In a few weeks I will head to Chicago for the spring CRE meeting. The Counselors are a great organization, and I always learn a lot. However, much of the “big data” covers the A markets (NYC, Boston, D.C., Chicago, LA) which is a long way from New Hampshire, Vermont, and Maine. Yesterday I was at a People’s United Bank event – “Investing at the Intersection of Main Street, Wall Street and Pennsylvania Avenue.” The keynote was John Traynor, chief investment officer for PUB. His 30,000 ft. view is well conceived and his metrics are solid. Two keys to look out for are an inverted yield curve (10-year treasuries/2-year treasuries); when it tips we most often see a recession 12 - 18 months later. The second is the wage and employment sector. Lots going on here. The aging of the population (and workforce) here in the Northeast; the percentage of advanced manufacturing of all industrial and manufacturing jobs; the education of our young people - the future workforce; the mismatch of skills and our overall competitive productivity.
On February 28, the GDP Q-4-18 numbers came out at 2.6%, and perhaps a little higher for all of 2018. With 2% inflation (+/-) this is pretty anemic and it has been for a while. There is great attention to the slowdown in China’s growth, but the reality is if they are now half of 12% - 16% that is still 3x - 4x faster/higher than here in the U.S. (The EU is hard to figure. Germany is humming economically, but social issues and EU politics, such as Brexit, and massive immigration have them bogged down).
So, sitting here on the 1st of March, the forecast is good/positive or 6, 12, maybe 18 months when some level of correction will kick in. How much and how long, no one is sure. In June, we will have experienced the longest continuous recovery in the post-war years (40+ months) but the actual bounce back is about 1/2 of what has been achieved in some previous recoveries, in terms of actual GDP growth, maybe 8-10% v. 16-20%.
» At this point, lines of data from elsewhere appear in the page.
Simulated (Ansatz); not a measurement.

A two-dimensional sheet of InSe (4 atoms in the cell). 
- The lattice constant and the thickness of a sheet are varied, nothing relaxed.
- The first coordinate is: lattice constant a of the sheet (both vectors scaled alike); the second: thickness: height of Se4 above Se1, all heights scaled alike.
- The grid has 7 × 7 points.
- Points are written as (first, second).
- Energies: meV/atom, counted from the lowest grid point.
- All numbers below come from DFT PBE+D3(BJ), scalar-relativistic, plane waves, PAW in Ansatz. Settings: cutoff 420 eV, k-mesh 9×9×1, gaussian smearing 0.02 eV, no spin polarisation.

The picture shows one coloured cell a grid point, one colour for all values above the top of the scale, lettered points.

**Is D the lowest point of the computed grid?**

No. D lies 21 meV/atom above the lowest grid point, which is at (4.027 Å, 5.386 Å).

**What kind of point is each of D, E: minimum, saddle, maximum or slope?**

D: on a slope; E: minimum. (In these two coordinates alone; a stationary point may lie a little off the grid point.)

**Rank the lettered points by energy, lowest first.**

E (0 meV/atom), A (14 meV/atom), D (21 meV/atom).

My takeaway as a commercial real estate guy is we need to focus on productivity gains to accelerate the economy (and grow it to cover the cost of expanding programs and entitlement costs). The current 2-2.5% GDP growth is barely keeping up with inflation. The structural deficit now exceeds $1 trillion annually. In 2018 Congress passed a $2.99 trillion budget while spending $4 trillion. This is not sustainable. The point being while the U.S. is still the global safe harbor our strength and prominence is fading. In 2018 China’s economy matched or exceeded the U.S. as measured by Purchasing Power Parity (PPP). The productivity discussion has been going on for years. For example, quoting Paul Krugman from his 1994 book, The Age of Diminished Expectations, “What about competitiveness? It is obvious to everyone that the once-vaunted U.S. superiority over other nations in technology and quality has eroded and perhaps vanished over the past decade...”
The PUB presentation nailed it – our economy, along with our stock markets and bond markets are built up on Main St. (businesses like you and me), but we live in a global world market, so politics, both national and international come into play. What we know we are likely to see is continued volatility in the markets. The 20% drop in December (Christmas Eve!) was daunting, but we have recovered. Timing these ups and downs is not humanly possible. That is where asset classes like commercial real estate can smooth out some of the peaks (and more importantly the valleys).
Extremely high construction costs for new construction have pushed pricing on existing buildings higher, well above historic norms, even adjusted for inflation. Those A markets are seeing bullish construction, even now, – condos, multifamily, hotels and some office/mixed-use. Here in the peaceful suburban markets (a.k.a. “the boonies” to some) we have not seen as much activity. There are exceptions - Portsmouth, Rockingham Park in Salem, Woodmont Orchards in Londonderry (just coming out of the ground).
We in commercial real estate see a correction coming, and are actually looking forward to it, as some level of price normalization will be good for everybody.
Bill Norton, CRE, FMA, Hon. AIA NH, is a principal of Norton Asset Management, Manchester, N.H.